Thus, behavior-based safety has become a popular way of managing the people side of safety since it revolves around what motivates and reinforces people’s behavior. According to behavioral science research, the three most significant factors that determine a worker’s behavior are organizational structure, individual attitudes, and the consequences of the behavior (Krause, 1991). Organizational culture has an important impact on safety. It can unintentionally encourage unsafe behavior or foster beliefs that are opposed to safety. People who work in an organization become aware of its values and climate from observing how co-workers behave and how things are done. This awareness affects the worker’s behavior. Krause (1991) further claimed that attitude, the positive and negative feelings and thoughts that affect outlook and perception of the environment, is the second factor that can affect an individual’s behavior.  However, the relationship between attitude and behavior is not straightforward, as consequences control behavior (Krause, 1991). It is key to understanding why people act the way they do. It also explains the special challenges of promoting safety and health in the workplace.

Based on Skinner’s operant theory, behavior is motivated by events or conditions that follow it (Skinner, 1953). Pleasant consequences increase behavior and unpleasant consequences decrease behavior. At-risk behaviors and unsafe acts are often followed by feelings of excitement, comfort and convenience, while safe and healthy behaviors are often accompanied by inconvenience, discomfort, or even boredom. In addition, the presumed benefits of safe and healthy behaviors are either not experienced or delayed. The promotion of this theory within the behavioral safety field (Geller, 2005; McSween, 2002; Krause, 1997) has led many to believe that the antecedent-behavior-consequence (ABC) model focuses almost exclusively on the psychology of safety especially in the construction industry.

The focus of Behavior Based Safety (BBS) approach is on identifying the specific consequences that control essential or critical safety-related behaviors. Consequences are the most powerful motivators that determine behavior. Thus, to change unsafe behavior, there is a need to identify what consequences are motivating workers. The basic tools of BBS can be applied to improve the behaviors of every employee in an organization, from the worker performing the hands-on activities to the supervisor overseeing the entire effort. The approach consists of a wide range of tools, such as checklists, inspections, safety samplings, benchmarking, attitude surveys, documents and record analysis as well as involvement of experts and consultants.

Critical Behavior Checklist (CBC)

The critical behavior checklist (CBC) is believed to be one of the most valuable Behavior Based Safety (BBS) tools. Generally a CBC consists of a list of some of the specific behaviors required to complete a task effectively. The descriptions and examples in CBC address safety, and it is vital for improving competence at any task. Performance cannot improve without behavior-based feedback, and feedback is often most informative when linked to observations recorded on a CBC (Geller, 2000). Haupt (2001) developed the Safety Behavior Checklist (SBC), a unique approach, based on the New Zealand regulations (Occupational Safety and Health Service, 1995). This is based on the assumption that since accidents are more likely to have originated from unsafe acts and at-risk behaviors of employees, the identification of these behaviors can be made using an SBC.  The potential of accidents can be thus alleviated by improving workers’ safe behavior and eliminating their at-risk behaviors. Williams (2000) and Wayne (2004) identified and employed different approaches on implementing safety observation checklist. Both researchers used generic observation checklists and safety observation surveys respectively to improve the respondents’ safety performance.

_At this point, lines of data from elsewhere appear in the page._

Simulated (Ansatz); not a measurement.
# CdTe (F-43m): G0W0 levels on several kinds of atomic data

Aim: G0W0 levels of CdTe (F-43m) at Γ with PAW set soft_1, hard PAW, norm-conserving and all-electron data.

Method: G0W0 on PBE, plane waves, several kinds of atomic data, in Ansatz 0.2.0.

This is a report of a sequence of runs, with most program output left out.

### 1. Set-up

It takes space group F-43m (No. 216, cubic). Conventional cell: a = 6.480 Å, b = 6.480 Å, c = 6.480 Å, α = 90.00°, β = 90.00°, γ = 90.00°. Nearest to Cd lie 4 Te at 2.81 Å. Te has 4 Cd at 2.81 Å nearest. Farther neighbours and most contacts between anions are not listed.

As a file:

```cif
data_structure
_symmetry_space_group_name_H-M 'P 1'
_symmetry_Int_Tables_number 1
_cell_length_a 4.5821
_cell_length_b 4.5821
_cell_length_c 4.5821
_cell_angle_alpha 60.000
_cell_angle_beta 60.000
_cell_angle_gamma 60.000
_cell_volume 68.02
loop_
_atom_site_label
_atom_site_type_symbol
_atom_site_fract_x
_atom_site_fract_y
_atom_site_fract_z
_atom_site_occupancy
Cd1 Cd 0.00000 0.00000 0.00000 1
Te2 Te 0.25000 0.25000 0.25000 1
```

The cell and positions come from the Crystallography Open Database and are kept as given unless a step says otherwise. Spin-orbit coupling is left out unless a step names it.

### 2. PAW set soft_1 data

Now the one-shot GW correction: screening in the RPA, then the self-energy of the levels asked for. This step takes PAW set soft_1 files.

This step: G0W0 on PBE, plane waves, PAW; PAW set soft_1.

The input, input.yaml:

However, focusing on peoples’ behavior remains a subject of debate among safety professionals. Critics claim that BBS put the blame of safety failures on workers, without taking into account the whole system. Many argued that using generic observation checklists meant that observations are not conducted on specific activities. Additionally, they did not account for unsafe acts or at-risk behaviors that workers are likely to do when performing certain activities.  Likewise, results from safety observation surveys are uncertain due to the respondents’ tendency to fill the survey forms recklessly (Cornish, 2002).  Manuele (2002) claimed that basing safety efforts on the premise that man failure causes most accidents, the preventive efforts are directed at the worker rather than on the operating system in which the work is done. Despite criticisms that BBS tends to emphasize behavior, BBS should be recognized for focusing on the human side of safety. It is believed that it can be a powerful tool for achieving continuous improvement in safety performance.

The Study

This paper is based on the premise of Behavior Based Safety (BBS), an approach that focuses on identifying and changing unsafe worker behaviors. Since accidents generally originate from the at-risk behaviors of people, they can be prevented through the identification and elimination of these behaviors via a customized Safety Behavior Checklist (SBC). Hence, the study was undertaken with the objective of investigating the at-risk behaviors that construction workers may pose and perform during installation activities of scrubber through observing behaviors of workers involved during at-site installation of scrubbers.  It also intended to examine the impact of implementing the SBC and observed behaviors of workers involved during at-site installation of scrubbers. The motivation to the initiative is to establish whether construction workers’ safe culture can be improved via behavior modification, reducing the potential of accident events at the work site.

Organization X was selected as the case study of this investigation. Between 2011 and 2013, Organization X had engaged in more than 25 projects that involved in the installation of scrubber systems. A scrubber is an engineering control system that functions as a form of filtration system that controls the generation of air pollutants before release into the atmosphere. The installation of such a system is a high-risk activity involving working at height, using heavy lifting machinery and equipment as well as in hot work conditions. Based on the Organization X’s safety record from January 2013 until December 2013, a total of 36 incidents have been recorded. 19 cases of near misses, 12 cases of employee injury, and 5 cases of property damage were reported in the process of installing scrubbers. Even though no fatality was recorded, all these incidents fell into the fret category, which meant that they have the potential of affecting workers’ safety as well as organization’s reputation.

The process of installation of a scrubber involves several stages, starting from its arrival, to unloading, to secure installation and mounting at the designated location (AAF International, 2014; Hensen, 2012 and MAPCO, 2006). In order to unload the scrubber from delivery truck, the scrubber needs to be positioned in upright position, and then by using a crane or lifting machine, the scrubber will be lifted and shifted to a designated location (Harrington, 2005). Once it is in the exact desired position and location, workers will then conduct minor adjustments before mounting the bottom part of the scrubber column. At this point, workers are likely to be working at height. Throughout the process, the use of machineries and power tools are involved, and workers are required to wear personal protective equipment (PPE). Thus, during installation, several activities, which are categorized as high-risk tasks are performed. Workers tend to conduct these tasks without paying much heed to at-risk behavior, such as using bare hands to receive and adjust the lifted scrubber and improper use of tools, for example using a spanner for hammering. In order to achieve better safety performance throughout the installation process, project engineers, site supervisors and safety personnel must realize that their workers’ safety is a priority for every installation made.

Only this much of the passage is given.